Method and apparatus for determining substrate layer thickness during chemical mechanical polishing
Abstract
A chemical mechanical polishing apparatus includes a platen to support a polishing pad, and a polishing head to hold a substrate against the polishing pad during processing. The substrate includes a thin film structure disposed on a wafer. A first optical system includes a first light source to generate a first light beam which impinges on a surface of the substrate, and a first sensor to measure light reflected from the surface of the substrate to generate a measured first interference signal. A second optical system includes a second light source to generate a second light beam which impinges on a surface of the substrate and a second sensor to measure light reflected from the surface of the substrate to generate a measured second interference signal. The second light beam has a wavelength different from the first light beam.
Claims
exact text as granted — not AI-modifiedWhat is claimed is:
1. An apparatus for use in chemical mechanical polishing a substrate having a first surface and a second surface underlying the first surface, comprising:
a first optical system including a first light source to generate a first light beam to impinge on the substrate, the first light beam having a first effective wavelength, and a first sensor to measure light from the first light beam that is reflected from the first and second surfaces to generate a first interference signal;
a second optical system including a second light source to generate a second light beam that impinges the substrate, the second light beam having a second effective wavelength which differs from the first effective wavelength, and a second sensor to measure light from the second light beam that is reflected from the first and second surfaces to generate a second interference signal; and
a processor configured to determine a thickness from the first and second interference signals.
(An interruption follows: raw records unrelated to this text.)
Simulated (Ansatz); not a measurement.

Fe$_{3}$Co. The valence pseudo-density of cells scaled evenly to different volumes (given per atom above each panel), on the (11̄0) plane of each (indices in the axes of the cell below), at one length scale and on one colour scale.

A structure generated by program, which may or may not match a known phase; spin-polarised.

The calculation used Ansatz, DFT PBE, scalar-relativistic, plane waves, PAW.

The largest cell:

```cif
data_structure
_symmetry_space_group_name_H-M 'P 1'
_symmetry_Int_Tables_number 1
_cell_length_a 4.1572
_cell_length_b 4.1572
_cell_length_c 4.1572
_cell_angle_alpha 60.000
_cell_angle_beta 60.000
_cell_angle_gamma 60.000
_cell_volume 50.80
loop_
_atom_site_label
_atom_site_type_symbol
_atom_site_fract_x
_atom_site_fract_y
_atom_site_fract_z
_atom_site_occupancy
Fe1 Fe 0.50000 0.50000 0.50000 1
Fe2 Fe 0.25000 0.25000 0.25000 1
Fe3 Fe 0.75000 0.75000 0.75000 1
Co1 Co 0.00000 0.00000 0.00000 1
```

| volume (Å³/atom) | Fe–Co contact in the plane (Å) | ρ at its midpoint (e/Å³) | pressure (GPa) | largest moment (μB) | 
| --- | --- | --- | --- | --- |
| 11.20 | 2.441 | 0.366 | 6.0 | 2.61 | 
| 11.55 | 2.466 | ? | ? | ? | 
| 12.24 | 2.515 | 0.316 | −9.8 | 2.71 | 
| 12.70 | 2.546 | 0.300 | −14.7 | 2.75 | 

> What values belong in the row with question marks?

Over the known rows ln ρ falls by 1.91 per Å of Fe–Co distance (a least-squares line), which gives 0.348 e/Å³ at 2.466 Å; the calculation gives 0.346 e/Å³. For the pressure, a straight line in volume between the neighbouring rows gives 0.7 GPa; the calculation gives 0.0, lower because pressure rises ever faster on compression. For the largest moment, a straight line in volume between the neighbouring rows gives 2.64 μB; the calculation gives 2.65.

2. The apparatus of claim 1 , wherein the first and second light beams have different wavelengths.
3. The apparatus of claim 1 , wherein the first and second light beams have different incidence angles on the substrate.
4. The apparatus of claim 1 , wherein the first effective wavelength is greater than the second effective wavelength.
5. The apparatus of claim 1 , wherein at least one of the optical systems is an off-axis optical system.
6. The apparatus of claim 1 , wherein at least one of the optical systems is a normal-axis optical system.
7. The apparatus of claim 1 , wherein at least one of the first and second light sources is a light emitting diode.
8. The apparatus of claim 1 , further comprising a polishing pad which contacts the first surface of the substrate.
9. The apparatus of claim 1 , wherein the first effective wavelength is greater than the second effective wavelength.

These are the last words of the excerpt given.